The removal of this old toilet and it's cistern marks the beginning of the work to convert an ugly area of the house into a modern, useful space.
I live on the first floor of a converted Victorian terraced house in South London. It's unusual because as well as the main stairs in the entrance hall, it has another staircase leading down to the shared garden. This one is narrow and protrudes from the house. Next to this is the original outside loo, which I've been using for storage since I moved here.
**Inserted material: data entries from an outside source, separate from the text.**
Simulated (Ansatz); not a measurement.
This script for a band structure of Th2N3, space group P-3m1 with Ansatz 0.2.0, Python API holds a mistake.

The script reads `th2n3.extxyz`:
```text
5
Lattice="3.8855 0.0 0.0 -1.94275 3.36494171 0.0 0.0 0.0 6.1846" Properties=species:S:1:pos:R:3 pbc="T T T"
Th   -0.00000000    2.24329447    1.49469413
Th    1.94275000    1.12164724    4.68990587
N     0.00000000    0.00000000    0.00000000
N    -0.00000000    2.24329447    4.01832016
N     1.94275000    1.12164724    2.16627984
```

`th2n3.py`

This summer, I was working on the garden and hating the fact that I had to live with such an eyesore when the garden was so nice. The door to the stairs was only temporary and the other one, being as old as the house, (at least 1904) was rotting away. Also there was a leak in a pipe somewhere which I couldn't find but was making the walls damp. It all needed to be fixed but it still wouldn't be attractive or suitable for modern living.
I wished it could all go away, but slowly I got the idea of converting and extending what is effectively a brick lean-to out to the existing (modest) patio, thereby creating a little garden room with glass doors to look out on to the flowerbeds. It solves the problem of having to replace the doors anyway and would create some useful living space.
So I got a (nice lady) plumber round to disconnect the pipes and remove the toilet and cistern. Before that, I had to pile up everything I usually stored in there in the garden and cover it with a tarpaulin. Figuring out where I'm going to keep all this stuff is taxing my imagination for the moment.
The plumber removed the toilet by just smashing it to pieces with a large hammer (I could have done that), and pulling the cistern off the wall (that too). Anyhow, given my bad back and the insalubrious nature of the job at hand, I was happy to pay someone else to do it.
I wondered if the Victorian cast-iron cistern could be restored or converted to, say, a plant container, but it was far too rusted to face doing anything with.
After less than an hour, the job was done. There was even some lead pipe which I took to a scrap metal merchant and got some money for (£8.10 for 9Kg).
The next job is to hack away all the dry and powdery plaster, repoint the brickwork and knock through to the staircase. Meantime I'm looking for a builder to do the rest of the job. But for now, this is what the room at the head of this entry looks like.